To confirm our hypothesis maybe we can just choose to comment out blurred locations code and see our performance.

jywarren commented 3 years ago

Let's try eager loading, push it to unstable, and try it out, timing things in CURL for now? It's a little more primitive but could work:

https://www.badunetworks.com/performance-testing-curl-part-1-basics/

Thank you!!!

jywarren commented 3 years ago

I think we'll probably have to try a few different measures to reduce the load time. We could also filter results more if it's raw database size that's causing trouble. But reducing nested queries may help a lot. I like the idea of testing by:

To confirm our hypothesis maybe we can just choose to comment out blurred locations code and see our performance.

We could push such a test to unstable too in order to test it out.

Just be aware (@)icarito is using unstable a lot these past few days to test out an image upload issue. So if you mention his name in the chatroom you can both use unstable by taking turns or just making the other aware so you don't both try to push to it at the same time.

Thank you!!!

daemon1024 commented 3 years ago

I tested thing out on https://unstable.publiclab.org/api/srch/nearbyPeople?nwlat=55.3791104480105&selat=23.40276490540795&nwlng=-128.67187500000003&selng=178.76953125

Well the improvements are 10x already. From 30+seconds to 2-4seconds

Also tried to the query mentioned in the main issue body i.e. nwlat=10.0&selat=0.0&nwlng=0.0&selng=10.0 seeing improvements on a similar level ( near about 10x )

daemon1024 commented 3 years ago

So the next step would be to try eager loading. This should help in our performance significantly I believe.

I think we'll probably have to try a few different measures to reduce the load time.

Agreed. Will look into further improvements after improving this.

daemon1024 commented 3 years ago

The performance now seems to be regressed back to normal. I think it's not the right way to eager load the query. Will have to look into how to do it the correct way. Any inputs appreciated!
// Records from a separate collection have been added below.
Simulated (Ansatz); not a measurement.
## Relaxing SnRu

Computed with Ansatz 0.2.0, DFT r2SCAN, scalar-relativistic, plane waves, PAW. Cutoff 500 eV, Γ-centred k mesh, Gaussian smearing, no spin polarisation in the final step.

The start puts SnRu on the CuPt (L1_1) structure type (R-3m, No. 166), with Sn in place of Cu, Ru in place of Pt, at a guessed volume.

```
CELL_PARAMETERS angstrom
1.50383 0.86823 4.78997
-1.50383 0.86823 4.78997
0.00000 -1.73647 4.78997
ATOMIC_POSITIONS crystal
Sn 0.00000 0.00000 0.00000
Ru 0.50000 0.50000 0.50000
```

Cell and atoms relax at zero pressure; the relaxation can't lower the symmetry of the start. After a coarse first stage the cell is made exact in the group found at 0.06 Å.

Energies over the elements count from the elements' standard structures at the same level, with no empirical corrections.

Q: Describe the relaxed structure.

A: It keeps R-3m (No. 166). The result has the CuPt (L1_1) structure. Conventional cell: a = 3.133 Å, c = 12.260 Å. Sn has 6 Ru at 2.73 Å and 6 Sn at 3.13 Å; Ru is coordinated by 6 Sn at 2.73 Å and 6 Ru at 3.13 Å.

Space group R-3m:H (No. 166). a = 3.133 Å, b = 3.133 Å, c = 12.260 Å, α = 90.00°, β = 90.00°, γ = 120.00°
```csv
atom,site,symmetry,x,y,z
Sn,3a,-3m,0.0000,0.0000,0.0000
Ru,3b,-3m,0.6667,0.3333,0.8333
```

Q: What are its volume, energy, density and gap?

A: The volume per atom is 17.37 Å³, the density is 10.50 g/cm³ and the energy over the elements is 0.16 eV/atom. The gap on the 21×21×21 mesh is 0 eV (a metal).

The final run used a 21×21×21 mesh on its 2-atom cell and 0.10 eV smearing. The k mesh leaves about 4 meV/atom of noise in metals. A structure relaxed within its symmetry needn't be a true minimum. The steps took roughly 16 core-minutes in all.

daemon1024 commented 3 years ago

So we have a similar construct in nearbyNodes too. https://github.com/publiclab/plots2/blob/b70cbefa443ace9be1e83a5dde56a10e9603a135/app/services/search_service.rb#L144-L148

And that uses eager loading too. https://github.com/publiclab/plots2/blob/b70cbefa443ace9be1e83a5dde56a10e9603a135/app/services/search_service.rb#L137

History for this points to https://github.com/publiclab/plots2/pull/1987/.

daemon1024 commented 3 years ago

Reverted this commit since it broke things 😅

Tlazypanda commented 3 years ago

Hey @daemon1024 just noting here https://github.com/flyerhzm/bullet you can set this gem up locally to test whether the n+1 problem is getting resolved or not :v: This really helped me a lot to figure out the exact traceback of the n+1 query issue and change my code accordingly. Once the issue is resolved it will also stop generating the warning for n+1

jywarren commented 3 years ago

Hi @daemon1024 can you link us to the PR you're working in? Sorry if I missed that!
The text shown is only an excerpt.